The Gazette detailed the critical access issues at the courthouse last month after Chilmark resident Dianne Holt went there to observe a trial and nearly fell on the slippery wheelchair ramp. The lift had been broken for months.

This week, Superior Court Judge Gary Nickerson and district court clerk-magistrate Liza Williamson interrupted their work to appear before the commission and plead for action on the repairs, saying members of the public are being denied their basic rights.

Built in 1858, the brick edifice on Main Street in Edgartown is among the oldest operating courthouses in the state — and one of the most run down, according to a draft capital master plan issued in April by the Massachusetts Trial Court, which estimated it would cost $6.2 million to renovate it.

But because the majority of the state’s hundred or so courthouses are also in bad repair, the figure is a small drop in a giant bucket of $3.2 billion the court system says is needed to bring the state’s entire trial court infrastructure up to standard. It is not clear when or if the state legislature will consider the court’s proposal.

Complicating the problem is the fact that the Edgartown courthouse is owned by Dukes County, not the state, one of nineteen courthouses statewide that remained in county hands even after the state took over the trial courts in 1979. The building still houses the Registry of Deeds, but the rest of the courthouse is leased to the state.
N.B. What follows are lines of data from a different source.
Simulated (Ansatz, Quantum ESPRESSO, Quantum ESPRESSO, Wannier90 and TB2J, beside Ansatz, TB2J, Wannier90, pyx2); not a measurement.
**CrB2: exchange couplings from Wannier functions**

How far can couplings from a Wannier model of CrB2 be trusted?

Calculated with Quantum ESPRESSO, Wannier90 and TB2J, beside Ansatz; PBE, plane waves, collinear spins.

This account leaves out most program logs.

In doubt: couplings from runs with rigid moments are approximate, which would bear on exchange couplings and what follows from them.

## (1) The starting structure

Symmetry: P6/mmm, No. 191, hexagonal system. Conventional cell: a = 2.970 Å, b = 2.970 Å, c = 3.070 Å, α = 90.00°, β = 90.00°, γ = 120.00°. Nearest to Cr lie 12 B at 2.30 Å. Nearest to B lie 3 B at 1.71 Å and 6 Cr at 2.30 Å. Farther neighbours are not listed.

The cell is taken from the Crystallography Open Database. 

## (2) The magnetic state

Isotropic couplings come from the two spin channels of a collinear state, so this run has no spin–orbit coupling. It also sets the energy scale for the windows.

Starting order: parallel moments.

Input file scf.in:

According to the trial court, the state can’t “invest” in county buildings without legislative approval; on the other hand, the county has little incentive to pour money in buildings that serve another master.

Making the courthouse minimally accessible to all residents is the least the county should do, and its action this week is welcome.

But it’s time to engage the state in a serious discussion about taking over the courthouse and start pressing the legislature to make good on its pledge of equal justice for all.